# Proof of $f^{-1}(A) \cap f^{-1}(B)= f^{-1}(A \cap B)$

First let me say I am aware of the other threads on this result. The reason for me making this thread is to find out whether or not my proof/proof attempt is correct.

The problem stated in full detail is given below.

Let $$X,Y$$ be sets and $$f:X \rightarrow Y$$, let $$C,D \subseteq X$$ and let $$A,B \subseteq Y$$. Prove that $$f^{-1}(A) \cap f^{-1}(B)= f^{-1}(A \cap B)$$.

Here is my attempt:

$$f^{-1}(A) \cap f^{-1}(B)= { \{x\in X \mid f(x) \in A\}}\cap { \{x\in X \mid f(x) \in B\}}= \{x\in X \mid f(x) \in A\wedge f(x) \in B\}= \{x\in X \mid f(x) \in A\cap B \}=f^{-1}(A \cap B)$$

If anyone would be kind enough to explain to me where I've gone wrong or made an unjustified assumption I would be very grateful!
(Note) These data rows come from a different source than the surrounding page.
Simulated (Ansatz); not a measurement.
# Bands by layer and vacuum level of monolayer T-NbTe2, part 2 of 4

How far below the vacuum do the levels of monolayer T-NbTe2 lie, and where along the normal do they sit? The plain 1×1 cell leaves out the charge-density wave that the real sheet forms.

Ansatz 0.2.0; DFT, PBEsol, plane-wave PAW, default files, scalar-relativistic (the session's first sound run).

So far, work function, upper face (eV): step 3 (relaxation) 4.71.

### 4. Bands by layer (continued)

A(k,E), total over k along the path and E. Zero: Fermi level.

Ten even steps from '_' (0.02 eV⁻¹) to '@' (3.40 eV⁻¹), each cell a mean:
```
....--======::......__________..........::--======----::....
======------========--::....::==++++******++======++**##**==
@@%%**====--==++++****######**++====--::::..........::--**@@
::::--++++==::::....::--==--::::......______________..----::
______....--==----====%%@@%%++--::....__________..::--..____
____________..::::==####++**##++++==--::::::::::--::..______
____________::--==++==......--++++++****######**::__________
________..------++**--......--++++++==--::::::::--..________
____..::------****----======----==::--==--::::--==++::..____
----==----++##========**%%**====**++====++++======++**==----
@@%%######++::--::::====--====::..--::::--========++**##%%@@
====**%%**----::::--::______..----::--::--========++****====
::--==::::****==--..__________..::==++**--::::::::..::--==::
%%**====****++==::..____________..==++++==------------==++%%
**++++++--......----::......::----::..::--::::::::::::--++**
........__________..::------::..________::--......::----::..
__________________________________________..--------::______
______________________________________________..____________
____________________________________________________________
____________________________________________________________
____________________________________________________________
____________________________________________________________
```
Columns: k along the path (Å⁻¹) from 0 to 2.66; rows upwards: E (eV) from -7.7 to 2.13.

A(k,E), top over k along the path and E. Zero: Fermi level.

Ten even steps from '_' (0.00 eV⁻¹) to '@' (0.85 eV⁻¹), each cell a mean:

• you have only proved $f^{-1}(A) \cap f^{-1}(B)\subseteq f^{-1}(A \cap B)$. You will need to prove that $f^{-1}(A \cap B)\subseteq f^{-1}(A) \cap f^{-1}(B)$ – Neo Oct 16 '18 at 11:32
• @Neo Really? As far as I can tell I have only used equality ad not implication rules... – krtgdl Oct 16 '18 at 11:33
• @Neo Nope. Every equality OP wrote is true, they proved equality, not just inclusion. – 5xum Oct 16 '18 at 11:35
• Learnt something new, I was marked wrong in an assignment for doing that once :/ – Neo Oct 16 '18 at 11:37
• @Neo If you did it the wrong way, it might have been marked correctly. It's possible to use the correct tool incorrectly. Or maybe you were cheated. I'd have to see the concrete example. – 5xum Oct 16 '18 at 11:56

\begin{align}x\in f^{-1}(A)\cap f^{-1}(B)\iff &(x\in f^{-1}(A)\land x\in f^{-1}(B)\\\iff& f(x)\in A\land f(x)\in B\\\iff& f(x)\in A\cap B\\\iff& x\in f^{-1}(A\cap B)\end{align}